A Georgian anti-government activist has been fined ₾2,000 ($600) after being arrested while shouting anti-government slogans outside parliament.
Nodar Rukhadze, an activist from anti-government group the Shame Movement, was standing on the pavement outside the closed gates of parliament shouting into a megaphone when he was approached by a group of police officers and told to move.
In a footage released by the Shame Movement, Rukhadze is seen shouting anti-government messages such as ‘shameful slaves’, targeting the government, and Prime Minister Irakli Gharibashvili in particular.
The video shows a police officer approaching him and asking him to move away from the gates. After a brief exchange, the officers forced him into a nearby police van.
Tbilisi City Court fined Rukhadze for disobeying police. However, the Interior Ministry had requested he be jailed; disobeying police carries a maximum sentence of 15 days administrative arrest.
The arrest on Tuesday came shortly after opposition leader Nika Melia was detained in a raid on the UNM party offices in Tbilisi.
[Read more on OC Media: Protests and Western condemnation after Georgia opposition raid]
Rukhadze told OC Media that he came to the gates of the parliament because he knew government officials were in the yard of parliament paying tribute to the victims of the Soviet occupation.
‘A police officer approached me and you can tell from my expression in the video, I couldn’t understand what was going on. I was sure that they would just take me to the other side of the road and I was ready to follow them, but halfway through I realised they were taking me to the car and arresting me’, he recalled.
‘It was unthinkable — using such force for standing on one spot and chanting. They were arresting one person and about eight or nine police officers were involved. Absurd.’
Guro Imnadze, a lawyer from local rights group EMC, told OC Media that Rukhadze’s arrest was ‘unprecedented’.
He said that Rukhadze was expressing a peaceful protest in a public space and that police had no grounds to move him from where he was standing or to arrest him.
Imnadze said that the arrest came without any explanation or suggestion for him to act differently.
‘Even when there are specific grounds, like for example, a citizen is blocking a road, the police have to use a light measure, use proportionate force — prevent the person from staying on that particular spot, but not arrest them’, Imnadze explained.
In this case, he said that the protest was not interfering with any movement.
Imnadze also said that the Interior Ministry’s request to jail Rukhadze was ‘unheard of’.
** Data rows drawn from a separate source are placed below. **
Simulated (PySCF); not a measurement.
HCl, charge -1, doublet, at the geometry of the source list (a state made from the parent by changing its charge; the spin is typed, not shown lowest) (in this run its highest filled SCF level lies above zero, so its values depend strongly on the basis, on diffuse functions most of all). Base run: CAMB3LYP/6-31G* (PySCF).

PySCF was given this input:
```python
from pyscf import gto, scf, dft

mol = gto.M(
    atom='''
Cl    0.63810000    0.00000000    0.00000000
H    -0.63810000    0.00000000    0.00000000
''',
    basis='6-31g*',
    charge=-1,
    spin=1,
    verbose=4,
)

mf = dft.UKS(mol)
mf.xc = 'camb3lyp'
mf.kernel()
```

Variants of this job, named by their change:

‘When a police officer is part of obvious lawlessness, is clearly violating the law, is abusing their own competence, is misinterpreting the law — if a citizen is not obeying this, is resisting — this cannot be considered disobeying police or be considered grounds for a strict sanction’, Imnadze said.
He added that in the recent past, police had frequently abused such measures — arresting people, moving them away from specific areas, and releasing them in several hours.
‘This is very problematic’, he said.
Rukhadze told OC Media that he planned to appeal the court’s decision, and if necessary, take it to the European Court of Human Rights (ECHR).
When approached for comment by OC Media, the Interior Ministry did not state on which basis Rukhadze was asked to move, nor why they asked the court to jail him.